Are you lying to, deceiving, and cheating your employer? On communitarian assumptions, you are doing the productive work you accomplish at home with your wife’s help. You accurately report the hours worked at home, and those hours are over and above the time you put in at the office. So, it seems to me, you are not lying to or deceiving your employer. Moreover, since your wife does the work better and faster than you can, your employer, rather than being cheated, is doing well from this mutually beneficial arrangement.

If you are not cheating your employer, neither are you cheating the government out of taxes, even on the assumption that they would be higher if you and your wife were listed on your employer’s payroll as two separate employees and compensated individually. As with the father of the family with the convenience store, you reasonably report the income resulting from all the common productive work within your household.

But what about the advantage this arrangement gives you over your fellow workers? It is real, but I do not think it is in any way unfair. Getting work done is not like competing in a sport or game in which individuals are matched against individuals. Even in the workplace structured by individualism, people help one another to some extent, and often the most productive are those who know how to get others’ cooperation and support. Nobody thinks a successful executive with productive assistants and excellent secretaries deserves less compensation and status than less successful competitors who do more of the work themselves. The advantage over fellow workers that you enjoy by having your wife’s help seems to me no less fair. You contribute more than they to the common good of the business, and how you accomplish this within your family circle is no concern of theirs.

What about depriving your wife of recognition for her excellent work? Certainly, she deserves recognition for it, and you should give it to her in abundance. But if you do and she is satisfied with your affection and gratitude and the children’s, I see nothing wrong in her voluntarily forgoing others’ recognition.

While I am persuaded by the preceding considerations, other reasonable people might disagree, and you should not act on my view unless really convinced of its truth. If you are not, what I have said thus far will not provide the help you need in forming your conscience. In that case, how might you proceed?

You could tell your employer about your wife’s computer skills and the help she gave you in learning the desktop publishing program, and ask whether there would be any objection to her doing the desktop publishing tasks you take home. If your employer objects, you will have to desist and make appropriate restitution to him. Moreover, if you believe that you have wronged your fellow employees, cheated the government, and deprived your wife of due recognition, you also will owe restitution to them. If your employer agrees, however, you can reasonably assume that what you have been doing has been fair to him and go on doing it without making restitution to him. Nevertheless, you will have to judge conscientiously whether the arrangement has been and will be fair to your fellow employees, the government, and your wife. Unless you are convinced it is, you must at once begin to treat all parties as they deserve and you also will owe appropriate restitution to the party or parties you judge you have treated unfairly.

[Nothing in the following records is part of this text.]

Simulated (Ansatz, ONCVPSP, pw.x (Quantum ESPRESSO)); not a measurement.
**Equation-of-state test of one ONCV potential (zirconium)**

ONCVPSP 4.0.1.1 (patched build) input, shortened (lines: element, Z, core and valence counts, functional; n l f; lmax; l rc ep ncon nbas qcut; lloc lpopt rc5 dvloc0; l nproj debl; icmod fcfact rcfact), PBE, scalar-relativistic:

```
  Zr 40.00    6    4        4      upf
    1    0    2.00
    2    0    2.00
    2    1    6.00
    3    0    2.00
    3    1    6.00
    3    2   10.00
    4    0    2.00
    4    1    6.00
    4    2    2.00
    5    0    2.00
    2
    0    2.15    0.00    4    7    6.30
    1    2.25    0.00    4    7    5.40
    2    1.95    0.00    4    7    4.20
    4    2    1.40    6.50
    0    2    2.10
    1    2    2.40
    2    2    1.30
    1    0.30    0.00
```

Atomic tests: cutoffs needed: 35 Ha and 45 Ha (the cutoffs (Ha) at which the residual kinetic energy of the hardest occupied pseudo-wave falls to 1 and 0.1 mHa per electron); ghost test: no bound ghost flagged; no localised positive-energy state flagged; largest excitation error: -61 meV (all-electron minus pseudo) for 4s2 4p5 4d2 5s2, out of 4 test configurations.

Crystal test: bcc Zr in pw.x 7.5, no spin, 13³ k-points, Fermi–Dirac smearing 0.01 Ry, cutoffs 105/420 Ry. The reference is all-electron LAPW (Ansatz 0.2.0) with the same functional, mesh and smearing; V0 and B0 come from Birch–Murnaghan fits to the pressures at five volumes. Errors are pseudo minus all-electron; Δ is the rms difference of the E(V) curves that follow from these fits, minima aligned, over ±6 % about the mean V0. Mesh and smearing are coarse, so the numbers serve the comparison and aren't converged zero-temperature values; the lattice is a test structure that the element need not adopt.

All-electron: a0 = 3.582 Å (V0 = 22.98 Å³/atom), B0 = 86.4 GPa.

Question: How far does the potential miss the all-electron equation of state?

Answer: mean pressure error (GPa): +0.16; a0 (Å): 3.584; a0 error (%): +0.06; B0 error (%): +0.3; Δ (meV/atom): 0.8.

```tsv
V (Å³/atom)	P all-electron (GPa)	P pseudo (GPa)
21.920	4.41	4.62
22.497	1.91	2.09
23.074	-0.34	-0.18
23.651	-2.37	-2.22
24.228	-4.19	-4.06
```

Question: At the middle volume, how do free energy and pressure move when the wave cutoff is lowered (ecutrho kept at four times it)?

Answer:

I admire your wife and you for your way of life. Though very skillful with a computer, she quit working outside your home just before your first baby was born. She pitches in to help you with the typesetting so that you need not spend time on it at home. In this way, you enjoy the gratifying experience of spending your time at home together in activities with the children, housework, shopping, cooking, and so on. How blessed it is when a couple live together in such communion! Hope and pray the Holy Spirit will continue to enrich and strengthen your love, so that you will rejoice in it until death parts you and then, when resurrection rejoins you, forever and ever.